The bright green color of the newly opening leaves, the moss green of the lake below, the white and pink of blooming dogwoods, and the lovely purple pink hues of petunias and snapdragons glow all the brighter in the cloud-filtered light.
One of my favorite writing teachers once told me that I wrote with an "outsider's" viewpoint ? that my narrative style was the voice of a removed observer rather than a participant.
There is something to this. It is the same reason I took up photography at age eight when my parents bought me an Instamatic camera. When one photographs life, one is removed from the center of the drama. I have always been more comfortable that way.
Up here in my aerie I am the watcher on the bluff. I can see the ospreys riding the wind like white-winged kites and some young people down at the water's edge, their four-wheelers parked close by. Beyond the trailer park, I can see a gray strip of highway, all those tiny pick-up trucks rolling by.
Like the Red Hot Chili Peppers' song - "With the Birds I'll Share this Lonely View."
I don't know if all humans experience this sort of separateness that is not separateness after all. The watcher and the watched at the same time.
My dear friend, JB, remarked this week, in an email about waves and particles and how scientists have said that waves are waves until they are observed, and then they act like particles (and if no one is observing, how do they know what happens to the unobserved?), that there must be some higher level of observation where the wave and the particle may be viewed as one and the same and not either/or.
He went on to say that he has always thought of empathy as being a key element of intelligence - but that sympathy is even more important, because while empathy - being able to imagine how another being feels - suggests separateness, sympathy - actually feeling with another being - suggests connection.

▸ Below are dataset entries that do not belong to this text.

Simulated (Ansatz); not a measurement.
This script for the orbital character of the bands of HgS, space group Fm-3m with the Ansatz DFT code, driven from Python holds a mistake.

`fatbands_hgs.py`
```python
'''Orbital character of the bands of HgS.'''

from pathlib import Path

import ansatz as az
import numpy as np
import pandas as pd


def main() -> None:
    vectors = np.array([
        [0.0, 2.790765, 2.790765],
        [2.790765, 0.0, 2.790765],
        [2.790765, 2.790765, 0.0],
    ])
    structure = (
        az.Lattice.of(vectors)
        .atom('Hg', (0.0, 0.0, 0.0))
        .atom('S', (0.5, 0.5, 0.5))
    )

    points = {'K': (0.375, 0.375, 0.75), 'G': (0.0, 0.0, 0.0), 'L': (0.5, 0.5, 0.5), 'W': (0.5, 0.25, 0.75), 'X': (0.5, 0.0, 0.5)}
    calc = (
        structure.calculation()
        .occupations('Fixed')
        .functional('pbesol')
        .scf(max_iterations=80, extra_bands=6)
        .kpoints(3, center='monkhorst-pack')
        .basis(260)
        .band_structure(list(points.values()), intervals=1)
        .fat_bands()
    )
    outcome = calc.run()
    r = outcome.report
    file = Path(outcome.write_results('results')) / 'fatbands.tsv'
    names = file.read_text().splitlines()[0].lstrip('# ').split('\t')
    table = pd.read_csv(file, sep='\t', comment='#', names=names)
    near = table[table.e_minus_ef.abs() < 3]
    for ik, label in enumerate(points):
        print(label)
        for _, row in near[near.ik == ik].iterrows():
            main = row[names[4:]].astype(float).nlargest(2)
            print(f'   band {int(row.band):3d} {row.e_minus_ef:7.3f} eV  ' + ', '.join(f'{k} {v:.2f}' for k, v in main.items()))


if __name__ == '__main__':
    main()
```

An outside observer may see the drama more clearly than those who are in the midst of it, but if she observes with sympathy, she might also experience the drama without being in its midst.
Lately I am surrounded at work by a majority of people with whom I don't want to experience any sympathy (which is not to say that I don't have some genuine friends among the madding masses).
I am questioning my life's purpose and my penchant for finding myself in places where I don't fit.
When I was five my favorite song was "The Fool on the Hill," by the Beatles.
It was the same year I wrote my first story in red print on my mother's electric typewriter and illustrated it with crayon pictures of dragons.
And somehow that long ago has shaped this now.